Artificial Poverty II

When critics of the welfare state began to voice their opinions about its consequences they are often labeled as uncaring or indifferent toward the poor. Accusations of “blaming the victim” abound. They say that we want to remove the “safety net” that serves to catch those, for reasons beyond their control, who have fallen into poverty. Nothing could be farther from the truth. However it’s important that we understand what safety nets are for. They serve the purpose of catching those who have fallen not those who have laid down of their own volition. And it would do us good to remember that every net has its limit. And I believe we are watching our safety net fray right before our eyes. The truth is many of the political “do gooders” who expand the welfare state are more preoccupied with either its ability to curry votes or its appeal to their self-righteousness than they are the consequences that follow. Even a plan created with the best of intentions does not always hold up to the actions and reactions of flesh and blood human beings who are motivated primarily by self-interest. It has been repeated ad nauseam but that’s because its true, the road to hell is paved with good intentions.

Relative Poverty

As stated in the previous article the rise of the welfare state has given birth to a new definition for poverty. Since the majority of the poor possess material assets that were once exclusive to the middle class poverty is no longer defined absolutely. It has taken on more of a relative meaning. That is to say poverty is now defined by comparison to someone else. And this is proving to have dangerous consequences.  When the foundation for defining the poor is how well they measure up to the rich then we have the ingredients to incite class warfare. When poverty was defined in absolute terms and a man acquired adequate housing, clothing, food and transportation he was inclined to be content with his lot because he did not consider himself poor anymore. But today you can have all those things, with an Xbox, smartphone and $150 shoes to boot and still live under the cloud of “relative” poverty. This twisted logic can only lead to envy. We only have to think back to the flash mobs of the “occupiers” to see that it has. You had people using smartphones from the late Steve Jobs, and laptops by Bill Gates to organize a movement to spend the night in parks that the tax dollars of the rich helped to pay for. Oh and you can’t forget those Starbucks lattes! “That darned one percent!” Despite the obvious reality that envy separates us more than dollars and cents the class warfare rhetoric wages on with calls for redistribution of wealth. What should be even more embarrassing to us in our envy is the statistical evidence concerning the rich and the poor. Only 3.5 percent of Americans have a net worth of one million dollars or more.* A study done by academics at the University of Michigan followed people in the bottom 20 percent for eight years. They discovered that only 3 percent of the American population remained in the bottom 20 percent at the end of an eight year period.** If you were to combine those two you have less than ten percent of the population that make up the “consistently” rich and poor. That leaves roughly 90 percent of us who are significantly neither. You would think that the rich and the poor are the biggest classes that exist if you listen to media pundits and politicians. Obviously they are not. So who redistributes what to who?

 Real Poverty

We have to admit in this era of relative poverty and consequently relative riches, that the real wealth that seems to be lacking is not money or materials. What is scarce is moral capital. The values, standards, and sense of personal responsibility that serve to elevate any person or people. The mere relocation of money from one person to the next does not contribute one iota to alleviate the effects of the self-destructive behavior of many of those in poverty today. Real poverty is spiritual, so if we want to distribute or redistribute anything it should be values.

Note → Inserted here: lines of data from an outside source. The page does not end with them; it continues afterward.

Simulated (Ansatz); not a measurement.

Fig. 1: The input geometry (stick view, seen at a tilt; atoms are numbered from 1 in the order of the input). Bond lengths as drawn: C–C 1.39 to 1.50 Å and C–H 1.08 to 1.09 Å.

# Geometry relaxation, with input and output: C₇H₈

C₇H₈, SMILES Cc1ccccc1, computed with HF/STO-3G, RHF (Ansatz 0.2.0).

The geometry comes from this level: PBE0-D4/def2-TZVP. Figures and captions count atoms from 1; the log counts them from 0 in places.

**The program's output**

*Thomas J. Stanley and William D. Danko, The Millionaire Next Door: The Surprising Secrets of America’s Wealthy p.16

**Greg Duncan et al., Years of Poverty, Years of Plenty: The Changing Fortunes of American Workers and Families (Ann Arbor: University of Michigan Press)

6 Responses to “Artificial Poverty II”

  1. Tamika M. Johnson

    It is my opinion that the discussion or debate about the “haves and have nots”, wealthy vs. middle class and poor, is simply another diversion from the real issues. It is an age old tactic that people use to manipulate others into their way of thinking. This brings to mind the French debates over the bourgeosie class rising to power. Their intent originally was to overthrow the monarchy and establish themselves as a higher class of people with the inclusion of bringing the lower class with them. In essence, they wanted to show that more than the nobility had a right to be noticed. However, as time moved on and the movement evolved, it was seen that the lower class proletariats grew in number and thus strife among the classes resumed. I agree that we are supposed to live in the increase that God has given us but not at the detriment and destruction of our moral foundation.


  2. Micah Stewart

    The greatest thing we can do to help others is get rich spiritually! Minister to multitudes like the Master, unleashing countless miracles moved by compassion. -Micah Stewart


    • Tamika

      That boils down to loving others. The problem many have with this is that they don’t love themselves and thus nullify their love for others. How can one love another and thus minister to that person effectively, if he/she doesn’t receive the love God has for us within himeself/herlf?


  3. Gwen Jenkins

    This reminds me of that song, “Let’s Give ‘Em Something to Talk About”, we’ll talk about love! When we talk about it, it’s usually from a physical perspective, but actually since love is the foundation of all things, we love in every moment, whether we realize it or not. One minute we give a thought of love for the baby we hear crying and the next minute we take love away when we have an unkind thought about the rubber neckers holding up traffic. I am grateful for this forum that gives me something to talk about in a way that can lead us back to being in a state of love. Thank you!


  4. chr1

    Moral capital is always scarce, especially in our own lives, but if we make room for it, and grow it, it gets bigger. Then maybe it can do some good, and in ways we never anticipated.